The Dude
Jeff Bridges made his uncredited movie debut as a babe-in-arms in 1950 in The Company She Keeps, recalled by its distinguished producer, John Houseman, as 'the only picture of which I am totally ashamed'. He went on to earn from Pauline Kael the tribute that he 'may be the most natural and least self-conscious screen actor that has ever lived'. He studied acting in his teens and took up photography at the same time, and after his wife gave him a Widelux camera in the late 1970s, he became one of those actors (Peter Sellers, Dennis Hopper and Diane Keaton among them) who became photographers of professional standing. His speciality has been pictures taken of the film-making process. 'I found that photography was a great way of relaxing on the set,' he has said. 'It was a kind of entertainment for me - shooting pictures of everyone else on the job.'
All his life has been spent in and around movie studios, and he has wryly described himself as 'the product of nepotism'. He was born in Los Angeles in 1949, son of Lloyd Bridges (star of B-movies, supporting actor in major films), and brother of Beau Bridges, eight years his senior. His father, briefly a member of the Communist Party, became a reluctant 'friendly witness' before the House Un-American Activities Committee in 1952 to protect his family. He remained a man of liberal views, but the dark cloud of betrayal hung over him until his dying day. Beau, after attempting a career as a basketball player, became a glamorous juvenile lead, at least for a while. Meanwhile Jeff made a couple of appearances in his father's TV series Sea Hunt, did his military service in the Coast Guard and studied drama in New York. He surfaced in the cinema aged 21, as a small-town Texas teenager in Peter Bogdanovich's The Last Picture Show (1971), for which he received an Oscar nomination as best supporting actor.
With this role the six-foot-two Jeff eclipsed his father and brother and became a star. Playing a boy notable for his decency and ordinariness, desperate to lose his virginity and ready to serve in the Korean War without protest (the film's setting is 1951), he set a pattern for the kind of Americans he was to impersonate over the next 35 years. Admittedly, he was Oscar-nominated in 1984 as an extraterrestrial who crashes to earth in Starman (1984). But immediately on landing, his alien adopts the appearance and demeanour of an average US citizen.
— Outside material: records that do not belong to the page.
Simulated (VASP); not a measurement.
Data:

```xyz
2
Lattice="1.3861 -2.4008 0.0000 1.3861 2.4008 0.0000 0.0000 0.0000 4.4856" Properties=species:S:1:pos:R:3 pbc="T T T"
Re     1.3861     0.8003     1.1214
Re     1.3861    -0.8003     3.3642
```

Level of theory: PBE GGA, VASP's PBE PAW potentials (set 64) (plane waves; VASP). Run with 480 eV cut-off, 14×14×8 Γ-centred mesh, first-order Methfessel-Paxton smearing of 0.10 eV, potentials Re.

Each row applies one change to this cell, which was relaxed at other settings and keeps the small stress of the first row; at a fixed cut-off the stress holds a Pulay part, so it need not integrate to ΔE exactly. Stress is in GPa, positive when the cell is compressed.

In the four years after The Last Picture Show he was a young boxer pathetically hooked on getting ahead in the fight game in John Huston's superb Fat City; leader of a band of Civil War draft-dodgers out west in Robert Benton's directorial debut Bad Company (a Vietnam War allegory); the alcoholic young drifter in the John Frankenheimer film, The Iceman Cometh; a juvenile criminal drawn into an intense relationship with Clint Eastwood in Michael Cimino's debut Thunderbolt and Lightfoot; the innocent who comes to 1930s California to make his name as a writer and becomes a B-movie actor in Howard Zieff's Hearts of the West; and the eccentric Atlanta millionaire who takes up with local body-builders in Bob Rafelson's offbeat Stay Hungry. All were highly individual pictures, deep in the American grain, involving no conventional heroics.
This remarkable beginning led critics to compare him with Gary Cooper and Robert Mitchum for the charm, presence and low-key acting he brought to his roles in these cult classics. There followed three decades of constant employment. His performances deepened, occasionally he'd shock audiences when turning out to be the villain, hiding behind that open face (as in Jagged Edge), but he never indulged in protective egotism. Few of his pictures were sensational box-office successes, several were celebrated failures, but most were of considerable interest. Bridges never gave a bad performance, in several cases he was quite brilliant and usually projected a curious and very American combination of hope and puzzlement.
His best known later roles are the troubled US president in The Contender (2000) and the imperturbable slacker in the Coen Brothers' The Big Lebowski, though no single scene is as memorable as that in which he played the piano in The Fabulous Baker Boys as Michelle Pfeiffer sat on top of it singing 'Makin' Whoopee'. Perhaps his greatest performance, however, is his portrayal of a Californian beach bum seeking redemption by exposing an upper-class murderer in Ivan Passer's thriller Cutter's Way (1981), a critical and box-office failure now widely regarded as a masterpiece.